How to Run Deep Learning Experiments on a Linux Server

By Jason Brownlee on August 19, 2019 in Deep Learning 6

After you write your code, you must run your deep learning experiments on large computers with lots of RAM, CPU, and GPU resources, often a Linux server in the cloud.

Recently, I was asked the question:

“How do you run your deep learning experiments?”

This is a good nuts-and-bolts question that I love answering.

In this post, you will discover the approach, commands, and scripts that I use to run deep learning experiments on Linux.

After reading this post, you will know:

How to design modeling experiments to save models to file.
How to run a single Python experiment script.
How to run multiple Python experiments sequentially from a shell script.

Kick-start your project with my new book Deep Learning With Python, including step-by-step tutorials and the Python source code files for all examples.

Let’s get started.

How to Run Deep Learning Experiments on a Linux Server
Photo by Patrik Nygren, some rights reserved.

1. Linux Server

I write all modeling code on my workstation and run all code on a remote Linux server.

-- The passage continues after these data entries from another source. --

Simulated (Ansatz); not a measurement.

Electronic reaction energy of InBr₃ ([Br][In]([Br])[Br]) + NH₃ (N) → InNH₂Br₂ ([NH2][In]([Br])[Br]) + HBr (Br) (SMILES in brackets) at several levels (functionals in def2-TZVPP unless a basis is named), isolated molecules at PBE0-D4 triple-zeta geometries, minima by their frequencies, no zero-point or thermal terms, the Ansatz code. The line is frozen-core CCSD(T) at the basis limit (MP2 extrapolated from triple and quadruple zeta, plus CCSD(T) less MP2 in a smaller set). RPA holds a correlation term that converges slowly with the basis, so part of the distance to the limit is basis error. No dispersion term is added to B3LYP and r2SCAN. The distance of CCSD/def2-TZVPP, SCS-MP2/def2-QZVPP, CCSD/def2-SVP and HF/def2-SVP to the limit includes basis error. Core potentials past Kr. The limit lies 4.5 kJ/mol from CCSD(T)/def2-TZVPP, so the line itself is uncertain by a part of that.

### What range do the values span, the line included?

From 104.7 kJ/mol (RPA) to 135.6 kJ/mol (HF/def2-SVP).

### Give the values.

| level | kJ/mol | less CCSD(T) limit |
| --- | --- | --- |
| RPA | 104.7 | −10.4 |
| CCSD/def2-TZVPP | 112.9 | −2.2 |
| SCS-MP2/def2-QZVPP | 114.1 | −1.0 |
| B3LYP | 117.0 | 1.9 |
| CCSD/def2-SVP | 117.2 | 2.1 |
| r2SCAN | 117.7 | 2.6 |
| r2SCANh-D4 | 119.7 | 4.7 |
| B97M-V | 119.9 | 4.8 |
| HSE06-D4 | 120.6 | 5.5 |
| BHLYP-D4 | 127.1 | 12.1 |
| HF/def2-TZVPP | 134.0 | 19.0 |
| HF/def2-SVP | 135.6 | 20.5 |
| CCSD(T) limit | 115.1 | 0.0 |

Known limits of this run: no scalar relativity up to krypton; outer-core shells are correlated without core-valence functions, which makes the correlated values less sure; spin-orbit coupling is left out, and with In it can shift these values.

At the moment, my preference is to use the Amazon Deep Learning AMI on EC2. For help setting up this server for your own experiments, see the post:

How To Develop and Evaluate Large Deep Learning Models with Keras on Amazon Web Services

2. Modeling Code

I write code so that there is one experiment per python file.

Mostly, I’m working with large models on large-ish data, such as image captioning, text summarization, and machine translation.

Each experiment will fit a model and save the whole model or just the weights to an HDF5 file, for later reuse if needed.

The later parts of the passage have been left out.